7. Video games that looked compellingly awesome, but were far too complex to play unless you took them on as a full-time job. Now I understand the vacant looks my parents gave to those complex Atari 2600 games. Look at this game for example, it looks (and sounds) pretty awesome:
It appears to have it all right? Tight storyline, compelling villain, remarkably detailed graphics. To become facile at playing this would require me devoting roughly the same amount of time and effort as earning a masters degree in chemical engineering. Dammit, make it so I can shoot people easily! And don’t talk to me about a Wii – I already have a PS3 that just sits there, mocking me! Fuck you video game designers, you suck. Grievance aired.
8. Terrible movies that seemed like harmless plays on nostalgia but were actually brutal betrayals of fond childhood memories. I’ve said this like 800 times, so apologies for putting this one down again. But it really sucks that people go to see tripe like Transformers and GI Joe and are never exposed to awesomeness like The Hurt Locker. THL was a friggin action movie, yet it did the box office of a Jane Austen adaption done completely in mime. If you asked every single person in the world who saw both Transformers and The Hurt Locker which one they enjoyed more, I’m willing to bet that 100% of the people would prefer THL. Yet T:ROTF did over 30x the business.
JJ Abrams, do not bastardize Micronauts like this – I’m assuming the fact that they were only like 3% as popular as Transformers might help. But for Michael Bay and the rest of the rapers of childhood memories – you fucking suck, please make some movies that have a coherent plot and are not just excuses for loud, CGI-laden action sequences. Grievance aired (again).

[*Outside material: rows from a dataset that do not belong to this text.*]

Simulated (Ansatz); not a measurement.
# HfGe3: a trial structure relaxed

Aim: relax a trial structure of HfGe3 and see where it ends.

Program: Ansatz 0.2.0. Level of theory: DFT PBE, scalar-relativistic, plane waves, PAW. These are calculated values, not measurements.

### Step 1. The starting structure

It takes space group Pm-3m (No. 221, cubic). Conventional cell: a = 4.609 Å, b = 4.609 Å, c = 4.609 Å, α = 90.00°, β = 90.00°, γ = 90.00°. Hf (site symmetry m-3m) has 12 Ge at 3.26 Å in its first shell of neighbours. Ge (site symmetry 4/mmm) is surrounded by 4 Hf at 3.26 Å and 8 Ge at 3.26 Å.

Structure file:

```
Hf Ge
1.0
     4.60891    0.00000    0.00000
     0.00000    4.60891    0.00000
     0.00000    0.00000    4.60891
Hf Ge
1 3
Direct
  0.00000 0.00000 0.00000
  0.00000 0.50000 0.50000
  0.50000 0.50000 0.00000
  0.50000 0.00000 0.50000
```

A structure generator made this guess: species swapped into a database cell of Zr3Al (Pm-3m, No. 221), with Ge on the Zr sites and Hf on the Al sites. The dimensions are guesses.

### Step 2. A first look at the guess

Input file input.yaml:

9. Casinos plying their customers with delicious alcohol. I now realize that I have been taken advantage of, just like my boy Terrance Watanabe. I used to foolishly think that I was a dumbass for drinking too much and then gambling too much. But, as Terrance will prove in court, it’s the casino’s fault for letting me take out markers when hammered! Atlantis (and particularly that blackjack dealer who took severe offense at me (in jest) claiming to be doing “God’s work”) I’m coming for you! You better give me that $7k back that you stole from me.
And what’s up with the alcohol makers making it so delicious in the first place? Diageo, you suck, too. And Red Bull, you are pissing me off for the highly complementary (and complimentary in a casino – suck on that, homophone nazis!) flavor your product adds to a glass of vodka. This, combined with the (seemingly) communal fun of the craps table, is all clearly entrapment to take my cash! Fuck you casinos, Diageo, Red Bull makers and that dealer who hates me for claiming to do “God’s work”, you all suck and are stealing from some of our most solid citizens. Grievance aired.
10. wastedpotentialz.com. This website has not been the immediate stratospheric success I anticipated. Why not? Predictable internet writing style (mild profanity+self-deprecation-interesting topics/overuse of thesaurus+occasional mocking of audience/sprinkling of pop culture references*use of confusing mathematics symbols to illustrate points3). Lack of structure/focus and irregular posting haven’t really helped, either.
Grievance aired. However, I aver that I’m gonna work hard and improve this fucking site, no matter how stupid I am, even if I have to confabulate about Tiger Woods or Jersey Shore for like 2+1 straight weeks, you dumbasses.